In between trips, I’d pop into Herc’s [Ottenheimer] Living Room studio; he and I work really well together. It takes time with me. We laid down the rhythm tracks, and after that it was all me coming in with the dobro, slide, banjo, electric guitar, 12-string guitar, cello, bass, piano, synth piano, flute—not all at once, though [laughs]. I also did all the back-up vocals. Johnny’s Café took time. I’d go out and run my gardening company, save the planet, save up my money and then blow it all in the studio.


CW: Could you elaborate on the instrumental “All These Sharks”?


TW: It was an instrumental, a stomp—but then we had to go and say “All these sharks.” That’s a true story. I was working in Florida; it was 3 in the afternoon on a beautiful day. The waves were huge, pelicans everywhere, fish flopping around, and all these sharks fighting over the fish with these pelicans. Sometimes, a natural wonder will occur, and you’ll think, “All right, shakin’ it up a little bit.” I like that.


CW: Getting back to breakfast, how’s the omelet?


TW: The omelet is delightful—I’m mashing it around with the hash browns. It was presented beautifully, but the temptation to mix it all up was too great. I do so enjoy greasy, crispy hash browns. They work for me.


CW: Do you have a career game plan as far as music goes? What are you going to do after the release party for Johnny’s Café?
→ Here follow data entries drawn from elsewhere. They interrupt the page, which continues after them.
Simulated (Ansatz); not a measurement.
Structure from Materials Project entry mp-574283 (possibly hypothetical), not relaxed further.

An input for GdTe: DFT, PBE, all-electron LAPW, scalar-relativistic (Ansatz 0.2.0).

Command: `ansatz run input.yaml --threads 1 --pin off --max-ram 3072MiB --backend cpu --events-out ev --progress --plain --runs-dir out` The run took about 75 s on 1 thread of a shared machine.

TW: Give it all up [laughs]. I’m going to take a step back, look at my life and make sure I’m spiritually aligned for, quote-unquote, the next step. Small, regional tours are in the wings, and that excites me. So I need to be aligned so I don’t perpetuate all my self-sabotage—it runs rampant through my life, which pretty much everybody in town knows by now, I’m sure.


CW: Any parting knowledge, a grand Trace Wiren philosophy you’d like to drop in closing on the readers of City Weekly?


TW: I want it to be noted that I just sat here and laughed when you asked that. That’s my message: I sat here and laughed.